Recognizing that concerted efforts and investments are needed to address these issues and propel the Philippine cacao industry to thrive in the global market, the Canadian Government through Global Affairs Canada, Mennonite Economic Development Associates (MEDA) Philippines, and the Philippines Partnership for Sustainable Agriculture (PPSA) committed to support bridging these gaps through the five-year Resilience and Inclusion through Investment for Sustainable Agrikultura (RIISA) Project.
The Embassy of Canada in Manila, MEDA PH, and PPSA partner for the RIISA Project's Strategic Learning Agenda (SLA). In picture from left: Grow Asia Head of Partnerships Amy Melissa Chua, The Embassy of Canada in Manila International Assistance Officer Ivy Lecitona, MEDA PH Country Director Catherine Sobrevega, Embassy of Canada in Manila Head of Cooperation John Lok, and PPSA Country Director Angel Bautista during the signing of a memorandum of understanding between MEDA PH and PPSA.
Partners for Growth
Now on its third year, the RIISA Project is seeking to build more gender-inclusive, sustainable livelihoods, and profitable agri-businesses by directly supporting 5,400 smallholder farmers (40% are women) and indirectly supporting 35,000 women and men small-scale farmers through the cooperatives, associations, public institutions, and small and medium enterprises (SMEs) in the cacao sector.
The project is also expected to help strengthen the cacao sector and create more sustainable livelihoods for Mindanao women and men farmers by engaging and establishing partnerships, and providing technical support for diverse actors in the agri-food market system.
“I saw how the partners, the private sector and cooperatives are working together in the cacao sector. We are now in our second year of working with our partners. We will be working with 15 private sector, 15 cooperatives, and the regional and national cacao councils. We’re excited to see what can be done together,” said MEDA Philippines Country Director Catherine Sobrevega.

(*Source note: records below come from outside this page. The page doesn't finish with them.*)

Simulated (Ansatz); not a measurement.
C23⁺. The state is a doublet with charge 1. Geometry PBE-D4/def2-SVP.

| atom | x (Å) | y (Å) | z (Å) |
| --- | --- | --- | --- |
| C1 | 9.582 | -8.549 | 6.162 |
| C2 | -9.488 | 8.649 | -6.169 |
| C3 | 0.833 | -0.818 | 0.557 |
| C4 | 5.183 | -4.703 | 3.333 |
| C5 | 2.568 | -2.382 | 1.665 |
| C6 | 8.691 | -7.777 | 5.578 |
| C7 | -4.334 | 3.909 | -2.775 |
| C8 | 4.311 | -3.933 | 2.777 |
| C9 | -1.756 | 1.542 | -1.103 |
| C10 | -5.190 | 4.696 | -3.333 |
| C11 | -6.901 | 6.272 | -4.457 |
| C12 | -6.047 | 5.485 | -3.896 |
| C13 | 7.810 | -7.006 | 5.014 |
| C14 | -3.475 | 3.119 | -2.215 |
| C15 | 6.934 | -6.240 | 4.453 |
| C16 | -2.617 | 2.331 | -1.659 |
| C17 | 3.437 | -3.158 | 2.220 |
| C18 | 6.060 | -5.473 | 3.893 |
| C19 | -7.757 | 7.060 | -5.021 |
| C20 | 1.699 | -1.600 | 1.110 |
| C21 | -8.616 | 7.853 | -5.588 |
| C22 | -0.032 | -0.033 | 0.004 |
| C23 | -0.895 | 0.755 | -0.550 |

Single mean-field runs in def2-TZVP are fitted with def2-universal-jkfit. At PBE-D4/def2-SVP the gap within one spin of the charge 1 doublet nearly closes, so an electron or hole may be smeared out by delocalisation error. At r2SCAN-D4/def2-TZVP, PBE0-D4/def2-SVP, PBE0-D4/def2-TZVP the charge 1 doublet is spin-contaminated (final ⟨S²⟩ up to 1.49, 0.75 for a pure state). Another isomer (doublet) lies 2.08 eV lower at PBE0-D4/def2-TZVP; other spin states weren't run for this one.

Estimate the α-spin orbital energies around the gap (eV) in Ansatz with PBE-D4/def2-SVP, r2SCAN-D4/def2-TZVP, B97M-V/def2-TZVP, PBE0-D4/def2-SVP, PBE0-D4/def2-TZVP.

MEDA Philippines is an international economic development organization that creates business solutions to poverty. One of the main components of the RIISA Project is the Strategic Learning Agenda (SLA) which aims to promote the best Environmental Social Governance (ESG) practices in the cacao market system. This will help improve the current business practices of actors in the cacao industry.
“Strategic Learning is an important component of the RIISA Project. In other MEDA Projects, we usually have it at the end. I’m very happy that for this one, we are having it even at the onset of the project. We’re looking at what we are doing, what have been the best lessons, and how we can make sure that we are using these learnings to help the sector,” said Sobrevega.
MEDA PH and PPSA partner for the RIISA Project's Strategic Learning Agenda (SLA). From left: PPSA Country Director Angel Bautista, MEDA PH Country Director Catherine Sobrevega, and Grow Asia Head of Partnerships sign a memorandum of agreement.
Through stakeholder engagements, the SLA seeks to have a clearer understanding of the challenges that impede the equitable growth in the Philippine Cacao Sector. The project will also work on documenting best practices for integration of G-ESG in the cacao businesses and increase the awareness of relevant stakeholder groups on effective G-ESG business integration strategies. All these are expected to help identify the ways on how the RIISA Project could further the discourse and promotion of Gender Lens Investing (GLI) with various organizations in the cacao value chain.
MEDA Philippines, with the support from the government of Canada, is partnering with PPSA for the implementation of the SLA. PPSA is a multi-stakeholder platform for sustainable and inclusive food systems initiated by Grow Asia. Believing in the power of partnerships and knowledge exchange in shaping better lives for Filipino farmers, PPSA will support the RIISA Project and facilitate the development of the strategic learning activities and knowledge products, and help strengthen the cacao advisory council through capacity enhancement initiatives.
“With knowledge and learning as one of the main thrusts of PPSA, we didn’t think twice about this project. Hopefully, through this project we can help increase the adoption of inclusive value chain practices in cacao. We are excited to work with like-minded organizations who have the same passion to support smallholder farmers through multi-stakeholder collaborations,” said Grow Asia Head of Partnerships Amy Melissa Chua.